Hacker News new | ask | show | jobs
by ondrasej 5150 days ago
I wouldn't argue against using a formatting string in general, but the printf style order-based formatting strings are really bad once you need to localize your app and have to support languages with different word order. In this sense, .NET or Python3-like formatting strings with position-based formatting is orders of magnitude better and I was surprised that Sun decided to use %* instead.

Take a simple example in the lines of "I've seen {0} {1} {2}".format("John", "eat", "an apple") ...and try localizing this message into e.g. German.

I have a feeling that printf-style is one of the reasons, why the texts in localized versions of some programs are as bad as they are.

2 comments

glibc sprintf supports that as something like %2$s %1$s which Python could potentially support.

I don't buy the internationalization argument however. You have to explicitly select strings for i18n anyway and run them through something that retrieves the data from a catalogue based on the current language. It's not like you will override str.__mod__ to start i18n.

And if you want to do it right, there are more complex rules that need a special formatting language. For example if you want to display {count} error/errors, then the text of error/errors will vary based on language not just based on count 0/1/more but even more wildly based on language. E.g. some have a special noun declension for 2. For example in Polish, that might be when there are 5 errors: http://blogs.transparent.com/polish/cardinal-numbers/

Python supports `"%(name)s"`, which means you're not dependent on order at all -- in my opinion, much nicer than indexing into the parameter list:

  >>> "%(name)s has %(count)d %(thing)s" % {'thing': 'bananas', 'count': 10, 'name': "Phil"}
  'Phil has 10 bananas'
The new-style formatting allows that as well:

    >>> "{name} has {count} {thing}".format(
          thing='bananas', count=10, name='Phil')
    'Phil has 10 bananas'
It also allows for more complex expressions inside of format specifiers, so if you need to grab data out of an object, you can do something like:

    >>> from collections import namedtuple
    >>> Sentence = namedtuple('Sentence', ['name', 'thing', 'count'])
    >>> s = Sentence(name='Phil', thing='bananas', count=10)
    >>> '{dat[0]} has {dat.count} {dat.thing}'.format(dat=s)
    'Phil has 10 bananas'
which is verbose and contrived here, but could be immensely useful in cases like

    >>> '... {numeral[5]} {item.plural}'.format(
          numeral=fr_numerals, item=animal)
    '... cinq animaux'
How do you handle it when you need to convert, e.g., "American woman" to "femme américaine"?
You use something else. It's still just a format string, not a whole localization solution. Named arguments means it might be easier to hack together something like

    templates = {'en': '{adj} {noun}', 'fr': '{noun} {adj}'}
    print(templates['fr'].format(noun='fromage', adj='délicieux')
but that's still a hack, and doesn't even come close to addressing cases like Chinese's "{adj} {counter_word[noun]} {noun}" or gender concord or any of the myriad other things you come across in practice.

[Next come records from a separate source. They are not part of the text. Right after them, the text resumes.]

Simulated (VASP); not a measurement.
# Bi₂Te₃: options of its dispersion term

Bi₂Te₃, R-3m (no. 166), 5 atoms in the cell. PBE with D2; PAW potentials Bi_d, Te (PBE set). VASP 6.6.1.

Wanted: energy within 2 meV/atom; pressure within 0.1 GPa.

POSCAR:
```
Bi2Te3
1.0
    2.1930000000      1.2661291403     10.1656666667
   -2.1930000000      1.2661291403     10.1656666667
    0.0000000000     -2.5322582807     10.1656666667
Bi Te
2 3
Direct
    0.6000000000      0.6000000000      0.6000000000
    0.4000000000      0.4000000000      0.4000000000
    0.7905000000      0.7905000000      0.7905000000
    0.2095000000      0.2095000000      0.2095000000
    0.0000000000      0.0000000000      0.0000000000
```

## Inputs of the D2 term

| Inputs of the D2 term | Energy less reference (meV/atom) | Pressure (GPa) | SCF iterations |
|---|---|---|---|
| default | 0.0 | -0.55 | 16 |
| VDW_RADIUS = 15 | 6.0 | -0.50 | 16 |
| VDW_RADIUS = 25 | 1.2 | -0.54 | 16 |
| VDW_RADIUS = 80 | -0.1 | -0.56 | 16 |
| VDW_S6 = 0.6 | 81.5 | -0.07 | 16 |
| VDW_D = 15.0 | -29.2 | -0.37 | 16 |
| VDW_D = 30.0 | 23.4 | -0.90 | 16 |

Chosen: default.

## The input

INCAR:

Edit: used 'positional' instead of 'named'.

I found that I often (~1 time in 10) make a mistake with that syntax, and omit the trailing 's'. I think it's because I'm not used to having anything after a closing ')'.
Same problem here. Maybe the braces approach using {name} is an improvement upon %(name)s in that respect.
Do you really want to keep the same format strings when localizing an application? Isn't it much cleaner to just define multiple format strings? Translations in general don't work that way, you can't just move around words and translate them individually, usually the whole expression changes.
That's the point. You can't change the format strings to a different word order if the selection of values used to fill the fields is entirely dependent on word order (i.e., how the basic printf syntax works), unless you have a separate line/block of code that executes when the word order of the current locale differs.
I see your point now. Yes, I can see Python 3's syntax facilitate some of that work. I still think you will need branches and/or polymorphisms to do more complex localizations, especially when you need to support east asian languages.
We just have a database of sentences and a translation is a lookup in the DB by some unique identifier. Trying to semi-translate a string just doesn't work very well in the long run (for us).